Im sure code density is another thing that doesn't matter........

Now the funny thing about all of this is, what was the actual clock of the M3, 2.5 or 2.9. When looking to make a comparison 2.5 v 2.9 shaves another 100mV off Zen power consumption.

I asked simple question before (because i dont know) like what is the peak/95th percentile power a wide oooe arm core uses during a non thermally constrained benchmark, get crickets. Without data like this its all just going to be opinion, We can get this data for x86, we can manually set ctdp states and test on x86.........

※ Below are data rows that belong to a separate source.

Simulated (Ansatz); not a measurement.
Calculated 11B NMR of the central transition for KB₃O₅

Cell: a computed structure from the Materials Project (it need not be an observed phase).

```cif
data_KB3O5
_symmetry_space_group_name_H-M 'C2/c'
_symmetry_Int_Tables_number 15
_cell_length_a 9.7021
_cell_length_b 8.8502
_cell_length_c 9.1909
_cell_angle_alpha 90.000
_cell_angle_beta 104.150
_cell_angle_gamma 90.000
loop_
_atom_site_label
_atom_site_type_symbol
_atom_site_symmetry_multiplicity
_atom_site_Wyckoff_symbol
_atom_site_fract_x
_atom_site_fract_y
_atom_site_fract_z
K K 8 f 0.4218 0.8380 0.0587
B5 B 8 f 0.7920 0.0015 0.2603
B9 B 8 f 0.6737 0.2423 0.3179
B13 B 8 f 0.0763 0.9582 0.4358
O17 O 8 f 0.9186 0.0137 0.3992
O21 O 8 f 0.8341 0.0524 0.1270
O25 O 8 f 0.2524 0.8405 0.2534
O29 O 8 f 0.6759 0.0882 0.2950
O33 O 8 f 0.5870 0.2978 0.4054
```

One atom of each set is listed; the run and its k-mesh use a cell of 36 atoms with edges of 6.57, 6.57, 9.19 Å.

DeletedMember377562 · Feb 16, 2018

el etro said:
I completely disagree. Soon enough they will all meet the same dead end ILP extraction wise that Intel (and soon AMD) met. It's easier to follow than to trail blaze, don't expect the meteoric performance jumps we see right now to continue for long. There isn't much more that can be improved hardware wise for absolute performance, not without completely blowing up power budgets to the point where just adding more cores is far more efficient.

And even though it appears like Apple and soon Samsung are gaining on Intel and AMD, remember that the two have been stuck on 14nm for years now, while Apple and Samsung are getting the benefits of a node shrink. Once Intel and AMD move to 7nm (Well, 10nm for Intel), the bar will be set higher for ARM designs to beat.

What is there to catch up to? This statement about "it will stop at some time" has been repeated over and over again, and has been proven wrong again and again. It was first said to me on this forum when the A9 released. Now we're at A11 with 60% improved single core performance since then. And they (and Samsung) are achieving this with 4W SOCs! This fact can't be repeated enough. Compare that to Intel's 4.5W Core-M CPUs, and there is a clear difference in actual performance between them.

We might as well mention Intel's attempt at entering the smartphone segment with their Atom SOCs, which despite a ton of resources behind it and enough attempts, was still considerably inferior to Qualcomm, Samsung and Apple alternatives. After stupendous amount of subsidies, Intel ended up acknowledging defeat and escaping the segment altogether. When a company of Intel’s size, and with their enormous R&D, walks away from a huge money-making machine like the smartphone sector, it should tell you something…Intel also knew these SOCs would eventually catch up to and threaten the laptop segment of which they are currently dominating in.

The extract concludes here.